Flocking to McJobs
Too many sheepskins these days?
Bah, or baa you might say, depending on your experience with the job market of 2009. Either you are disgusted by the prospects of employment for your new college grad or you, and your son or daughter, realize that a BA is no guarantee of anything but the most mundane, maybe disappointing career choices. Starbucks anyone?
Sometimes it helps to see ourselves if we first look elsewhere. Like China. By some estimates, 8 million new graduates are flocking to that country’s great urban pastures in search of the promised nirvana of lucrative employment. Like students in the U.S., new Chinese students seem perplexed, if not astounded, that their new degrees are almost meaningless in the job market. Higher education in China is a wooly bubble, about to burst.

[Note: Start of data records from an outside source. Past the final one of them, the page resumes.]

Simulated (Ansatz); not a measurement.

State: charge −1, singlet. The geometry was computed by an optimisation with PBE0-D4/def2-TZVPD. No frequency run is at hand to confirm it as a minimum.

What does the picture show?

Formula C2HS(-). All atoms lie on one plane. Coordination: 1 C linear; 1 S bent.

Are too many people going to college?
Probably so. The very idea of college has somehow morphed from an institution of higher learning for those entering specialized professions, or desiring a more elevated, rounded educational experience to a marketplaces for jobs, not ideas. And college is expensive by any sane measure. The differences in income are highly exaggerated; and the fact (repeated on this blog) that 50% of entering freshmen never get a degree is telling. Most eventually wander off campus and suddenly find themselves with a “McJob, as a cashier at Best Buy a waitress at Denny’s or as office clerks in large, corporate offices.
So what really happens with a degree? You are witnessing it. About 2 million new grads enter the work force (er…I mean, unemployment lines) this Spring, at a time when 36% of employers are promising them starting salaries of $30,000 or less. Now, I don’t know about you, but in Bozeman Montana, that is far less than what a carpenter or a police officer might make– one a trade school “graduate,” the other with a 2 year degree in law enforcement.
What are we doing to our kids? Have you sat down with your 18 year old senior and discussed “life after high school?” Have you asked them if they really want to go to college? What makes im or her happy? Where do they find bliss? Remember, they are still young and looking for your guidance. In many, if not most household, college is an unspoken must.
Talk about it. Have you?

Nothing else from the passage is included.